ANOVA uses the sum of the squares to calculate the within-sample variance, SSwithin-groups, and the between-sample variance, SSbetween-groups. The F Value for each F test in ANOVA is calculated as follows:

F Value = [ SSbetween-groups / dfbetween-groups ] / [SSwithin-groups / dfwithin-groups ]

The p Value for each F test in ANOVA is calculated in Excel as follows:

p Value = F.DIST.RT( F Value, dfbetween-groups , dfwithin-groups )

If the calculated p Value is smaller than the specified alpha, the factor that is being evaluated in the F test is deemed to be significant, i.e., has an effect on the data values.

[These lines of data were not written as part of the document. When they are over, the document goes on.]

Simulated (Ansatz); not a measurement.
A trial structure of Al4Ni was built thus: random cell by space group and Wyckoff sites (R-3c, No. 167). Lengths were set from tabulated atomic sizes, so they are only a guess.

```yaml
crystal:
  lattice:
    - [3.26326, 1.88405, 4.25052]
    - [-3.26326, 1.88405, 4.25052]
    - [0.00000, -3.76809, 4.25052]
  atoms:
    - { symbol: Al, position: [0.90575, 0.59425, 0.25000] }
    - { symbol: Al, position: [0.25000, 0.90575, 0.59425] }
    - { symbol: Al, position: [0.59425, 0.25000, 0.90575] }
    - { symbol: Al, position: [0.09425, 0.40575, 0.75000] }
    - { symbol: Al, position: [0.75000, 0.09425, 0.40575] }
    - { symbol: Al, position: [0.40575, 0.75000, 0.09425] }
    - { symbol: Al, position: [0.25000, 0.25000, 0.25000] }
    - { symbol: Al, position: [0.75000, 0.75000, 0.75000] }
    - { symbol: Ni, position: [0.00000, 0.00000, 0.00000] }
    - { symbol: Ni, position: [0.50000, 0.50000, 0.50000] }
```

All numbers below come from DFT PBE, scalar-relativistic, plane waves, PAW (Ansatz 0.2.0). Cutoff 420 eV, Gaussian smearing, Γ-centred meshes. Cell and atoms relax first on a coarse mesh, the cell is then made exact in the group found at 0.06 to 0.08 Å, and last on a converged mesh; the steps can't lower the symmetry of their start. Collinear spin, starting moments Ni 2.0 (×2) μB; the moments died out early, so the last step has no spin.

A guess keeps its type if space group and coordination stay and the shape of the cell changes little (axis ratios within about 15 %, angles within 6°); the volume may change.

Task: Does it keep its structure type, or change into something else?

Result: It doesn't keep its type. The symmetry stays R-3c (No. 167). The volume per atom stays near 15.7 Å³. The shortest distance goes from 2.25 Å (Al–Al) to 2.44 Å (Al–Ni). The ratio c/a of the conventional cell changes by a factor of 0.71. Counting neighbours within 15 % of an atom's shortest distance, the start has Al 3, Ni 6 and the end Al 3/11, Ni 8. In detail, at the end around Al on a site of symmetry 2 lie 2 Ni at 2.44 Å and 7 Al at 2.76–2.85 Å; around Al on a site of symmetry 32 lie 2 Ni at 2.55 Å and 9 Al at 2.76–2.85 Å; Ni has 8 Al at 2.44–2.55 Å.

Linear regression uses the sum of the squares to calculate total variation (SST), explained variation (SSR), and unexplained variation (SSE). R Square of a linear regression is calculated as follows:

R Square = (Explained variation) / (Total variation) = SSR / SST

 

MAD

MAD can refer to either Mean Absolute Deviation (sometimes called Average Absolute Deviation) or Median Absolute Deviation. It is necessary to clarify which of the two is being calculated when deriving MAD for a set of data.

 

Mean Absolute Deviation

Mean Absolute Deviation is calculated by the following formula:

Mean Absolute Deviation = 1/n * ∑ (xi – xavg)

Mean Absolute Deviation can be calculated in all versions of Excel with the following Excel formula:

AVEDEV(data range)

Following is an example of the calculation of Mean Absolute Deviation using both the formula and a more detailed showing each step of the calculation:

Variation in Excel - Mean Absolute Deviation

 

Median Absolute Deviation

Median Absolute Deviation relies on the median and is therefore more robust than Mean Absolute Deviation. Outliers have a much smaller effect on the median than on the mean.

Median Absolute Deviation is calculated by the following formula:

Mean Absolute Deviation = 1/n * ∑ (xi – Median)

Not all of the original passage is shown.